When activating FLC In the Cessna 172, the Nose Up and Nose Down buttons are used to set the climb rate and you can see the rate change each time you click the button. When you activate FLC in the Caravan 208, how do you adjust the climb rate and where does the climb rate show up on the instrument panel? Thanks
Set an airspeed to maintain, then adjust power to increase your rate of climb. If you set say 140 knots, when you increase power you should see the nose automatically rise, allowing for a steeper climb.
I may be remembering this wrong, but I don’t think the 172 has FLC. If you are using the up down buttons, you are using VS, not FLC.
FLC will climb or descend to maintain your set speed. If you engage FLC at 160 kts you can increase your throttle and the aircraft will climb to stay at 160 kts, or you can reduce throttle and the aircraft will descend to stay at 160 kts.
The set speed will start at your current speed when you engage FLC, but I believe there was a scroll wheel to manually adjust the set speed.
You should use VS for descents, not FLC, if I remember correctly. Though I have used it in the sim.
VS is used when you want to maintain a set rate of climb or descent. So for example if you want to climb or descend at 700 fpm you would use VS.
FLC is used when you want to climb or descend while maintaining a set speed. If I want to climb or descend but want to stay at 140 kts then use FLC and adjust your throttle to get the rate you need.
The other posters have already said this in some form in the above posts, but I wanted to explicitly state that this is incorrect. FLC does not set a climb rate. V/S sets a climb rate. FLC will set a target airspeed.
Yes, something I missed from my earlier post. You can set a slower speed, and not increase power, and your climb rate will change as well.
The Cessna 172 has FLC. I use it all the time. Before takeoff, I click FLC and then the Nose Up button to the recommended rate of climb for the 172 at 74 knots. After takeoff, I activate autopilot and the airplane climbs at 74 knots until it reaches the target altitude I set with the ALT knob. This process is so simple I have been trying to duplicate it in the Caravan 208.

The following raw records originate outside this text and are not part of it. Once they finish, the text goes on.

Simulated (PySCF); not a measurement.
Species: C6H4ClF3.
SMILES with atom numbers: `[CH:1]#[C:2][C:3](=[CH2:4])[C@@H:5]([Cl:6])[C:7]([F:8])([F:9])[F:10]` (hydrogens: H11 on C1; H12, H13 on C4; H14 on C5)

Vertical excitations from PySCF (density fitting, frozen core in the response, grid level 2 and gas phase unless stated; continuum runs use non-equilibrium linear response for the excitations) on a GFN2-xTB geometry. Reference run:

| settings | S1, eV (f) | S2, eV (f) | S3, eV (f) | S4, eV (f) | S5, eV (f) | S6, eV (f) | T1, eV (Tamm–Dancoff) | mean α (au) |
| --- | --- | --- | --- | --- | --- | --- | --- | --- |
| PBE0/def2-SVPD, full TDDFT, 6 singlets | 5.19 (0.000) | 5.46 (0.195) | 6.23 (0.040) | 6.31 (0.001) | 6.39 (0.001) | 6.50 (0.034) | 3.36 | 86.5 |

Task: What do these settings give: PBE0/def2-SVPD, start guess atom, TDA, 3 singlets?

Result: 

Every video and written source I’ve seen says that the best “rate of climb” at takeoff is 74 knots for the Cessna 172. Before takeoff, I click FLC and then the Nose Up button to the recommended rate of climb for the 172 at 74 knots. After takeoff, I activate autopilot and the airplane climbs at 74 knots until it reaches the target altitude I set with the ALT knob. This process is so simple I have been trying to duplicate it in the Caravan 208.
The C 208 does have a FLC and the place it is seen is above the speed tape in a different colour when you scroll the wheel. It is not obvious but it is there. Scroll in to PFD a bit and you will see the numbers change at the top.
It does not highlight on the vert mode advisory but see below this screenshot
Here you will see it as 48kt on top of speed tape. It works if FLC is activated
Here you can see I set climb at 86kts - for demo purposes - and the little blue marker is next to that on the speed tape while she climbs and you can see FLC on the annunciator bar at the top.
The bit of information you missed here is you are using the C172 G1000 panel. The steam gauge panel doesn’t have FLC as that’s an autopilot function and the older KAP 140 autopilot doesn’t have that, where as the GFC in the glass cockpit aircraft does. What also didn’t help is the reference to climb rate. As others have pointed out FLC doesn’t set climb rate it sets airspeed. What you referenced was something Cessna established during aircraft development testing. The C172 will achieve its best rate of climb at the given airspeed. Note though that you are setting airspeed and the by product of setting the specific airspeed is its best rate of climb.
I never use the G1000 version, only steam 172, and variants of it, which is why I was surprised about the FLC in a 172 discussion. I know the G1000 has it, I just forgot it even existed. ![]()
I finally had a chance to apply the information you provided but I still could not get the FLC to work. Here’s the steps I took: I set the desired altitude with the ALT knob (5000 ft for example). I clicked the FLC button to turn it on. I roll the Up/Down wheel to try to set 95 knots. Nothing happens and no amounts show up above the Speed tape. Am I missing something? It seems like this should be very simple,
I can’t understand why yours is not, Did you click the FD to ON?
I think I might know why now. These are the exact things I do in sequence - however, when you get to the last screenshot, you will see the wheel states DN at the top and UP at the bottom - scroll the other way - they are reversed - I think this might be why you get no indication of the FLC speed.
You could use FLC for descent but it is more common to use FLC for climb and VS for descent while controlling speed with power.
I tried your suggestion and it worked. It is totally counter intuitive - up is down and down is up, but I am just glad to know that there is a way to use the feature. Surprised that in all the videos and msfs 2024 reading material there is no mention of the need to reverse the wheel when setting the FLC value.
Hi,
Actually the pitch wheel sense of rotation is just like a trim wheel. Maybe that’s why it has the “reversed “ sense. Pilots learn from the beginning to “push “ on the trim wheel forward to lower the nose and vice versa to raise it. Just like pushing on the yoke or joystick. The same thinking applies to the autopilot pitch wheel. Many autopilot controls were mounted horizontally on the pedestal. And at that location it would make more sense.
That is an interesting insight into IRL.
Here one scrolls up towards the DN arrow. I am not sure what an IRL C208 does but it either needs the labelling to be corrected and swapped or the scroll action corrected as in the real aircraft. .
Agreed, also the tool tip, which normally displays the Kts while scrolling doesn’t work. So when you scroll the wrong way and are new to the plane it sure doesn’t help. Anyway, glad you finally got to use the FLC.